News / Middle East

    Palestinians Search for Alternatives as Peace Process Founders

    Palestinian President Mahmoud Abbas attends a news conference discussing the Mideast peace process, Athens, Dec 8, 2010
    Palestinian President Mahmoud Abbas attends a news conference discussing the Mideast peace process, Athens, Dec 8, 2010

    Palestinian leaders are searching for alternative ways forward in their bid to establish a Palestinian state, following the collapse of the latest round of peace talks, this year.  One way they are trying to gain statehood is by seeking international recognition of a Palestinian state.

    Ramallah has all the trappings of a national capital: government ministry buildings, monuments, an office of the president and foreign representation offices that resemble embassies.

    Canada, China and Brazil are among the nations that have representative offices.

    Although some are staffed by career diplomats, the offices are not considered embassies because past accords prohibit the establishment of embassies and the exercise of diplomatic functions.  

    This month, the United States abandoned its demand for Israel to stop all construction of Jewish settlements in the West Bank, a condition that the Palestinians have for returning to talks with the Israelis.

    With the leverage lost, the Palestinian leadership intensified its efforts to convince as many countries as possible to recognize a Palestinian state. Palestinian negotiator Nabil Shaath leads the effort.  And, last week he asked European nations to recognize Palestinian sovereignty. He tells VOA the action aims to raise international pressure on Israel.  

    "In a situation like the one we're in - particularly because of our decision not to go back to violence - what remains is international action. We're not going to sit on our hands and hope that something will happen from the sky," Shaath said.

    Brazil, Argentina and Bolivia recognized a state of Palestine in December, joining a number of other nations that have done so in the past.  

    Ligia Maria Scherer, a career diplomat who holds the rank of ambassador, heads Brazil's representation office in Ramallah.  She explains why her government recognized a Palestinian state.  

    "Brazil believes that with this granting of recognition, we can contribute to peace in the region," Scherer said. "That is the objective, the purpose of everything that Brazil does concerning the question of Palestine and Israel."  

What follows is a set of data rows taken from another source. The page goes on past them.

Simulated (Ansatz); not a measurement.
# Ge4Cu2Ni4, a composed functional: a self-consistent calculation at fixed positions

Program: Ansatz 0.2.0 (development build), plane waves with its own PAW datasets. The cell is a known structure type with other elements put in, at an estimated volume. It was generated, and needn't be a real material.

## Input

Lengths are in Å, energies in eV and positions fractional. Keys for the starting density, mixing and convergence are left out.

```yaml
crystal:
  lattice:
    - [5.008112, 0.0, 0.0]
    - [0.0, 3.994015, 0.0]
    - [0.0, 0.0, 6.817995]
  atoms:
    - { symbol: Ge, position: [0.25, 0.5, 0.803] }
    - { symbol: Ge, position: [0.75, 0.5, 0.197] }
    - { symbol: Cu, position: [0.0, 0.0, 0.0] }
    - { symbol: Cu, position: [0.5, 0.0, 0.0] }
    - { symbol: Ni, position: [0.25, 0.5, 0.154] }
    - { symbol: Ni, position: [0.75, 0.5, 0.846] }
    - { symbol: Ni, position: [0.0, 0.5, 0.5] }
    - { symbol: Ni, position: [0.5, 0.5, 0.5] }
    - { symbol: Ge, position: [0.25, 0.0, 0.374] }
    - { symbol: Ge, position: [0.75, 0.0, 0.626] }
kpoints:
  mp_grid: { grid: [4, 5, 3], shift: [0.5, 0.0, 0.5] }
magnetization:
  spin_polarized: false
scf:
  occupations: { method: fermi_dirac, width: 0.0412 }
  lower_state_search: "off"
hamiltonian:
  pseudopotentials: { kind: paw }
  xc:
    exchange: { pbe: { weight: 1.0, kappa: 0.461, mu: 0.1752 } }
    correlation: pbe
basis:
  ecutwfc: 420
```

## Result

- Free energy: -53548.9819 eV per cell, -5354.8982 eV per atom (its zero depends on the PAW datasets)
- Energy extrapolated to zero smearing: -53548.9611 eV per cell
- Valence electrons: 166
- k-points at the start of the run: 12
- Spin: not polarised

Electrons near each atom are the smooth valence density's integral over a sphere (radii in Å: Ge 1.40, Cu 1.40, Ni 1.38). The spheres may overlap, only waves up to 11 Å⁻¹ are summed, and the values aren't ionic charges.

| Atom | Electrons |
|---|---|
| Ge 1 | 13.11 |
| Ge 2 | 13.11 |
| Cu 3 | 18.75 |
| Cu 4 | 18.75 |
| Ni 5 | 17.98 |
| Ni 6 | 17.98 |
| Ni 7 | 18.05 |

    The Palestinians hope to eventually have the United Nations recognize their sovereignty.

    Lobbying individual countries to grant recognition puts them on track to winning a majority of votes in the General Assembly. Their goal is to get enough support to one day win U.N. Security Council approval. Analysts say this is improbable because the United States does not support measures that Israel considers hostile.   

    The Israeli government says the decision by Brazil and others to recognize a Palestinian state hurts the peace process.

    Yossi Beilin is an Israeli politician who was deeply involved Israel's negotiation of the Oslo accords in the 1990's.  He doubts that achieving diplomatic recognition -- and words of support from nations with little influence in the Middle East -- will bring the Palestinians closer to having their own state.   

    "I understand their frustration, but I must admit that the solution is not a very serious one," Beilin said. "Unless there is a withdrawal of Israel from the West Bank there won't be a Palestinian state there.  And, imagine that the whole world recognizes a state which doesn't exist?  So what?  Psychologically, it might help.  Politically, it might enhance the current Palestinian leadership.  But if you ask me whether this is an alternative, it is like saying, since you don't want to marry me, I will read a book."

    The government of Israeli Prime Minister Benjamin Netanyahu says it remains committed to reaching a peace agreement.  However, the Israeli leadership rules out giving in to some of the Palestinians' key demands including a withdrawal from the West Bank and East Jerusalem, lands formerly controlled by Jordan that were captured by Israel following its victory in the 1967 Arab-Israeli war.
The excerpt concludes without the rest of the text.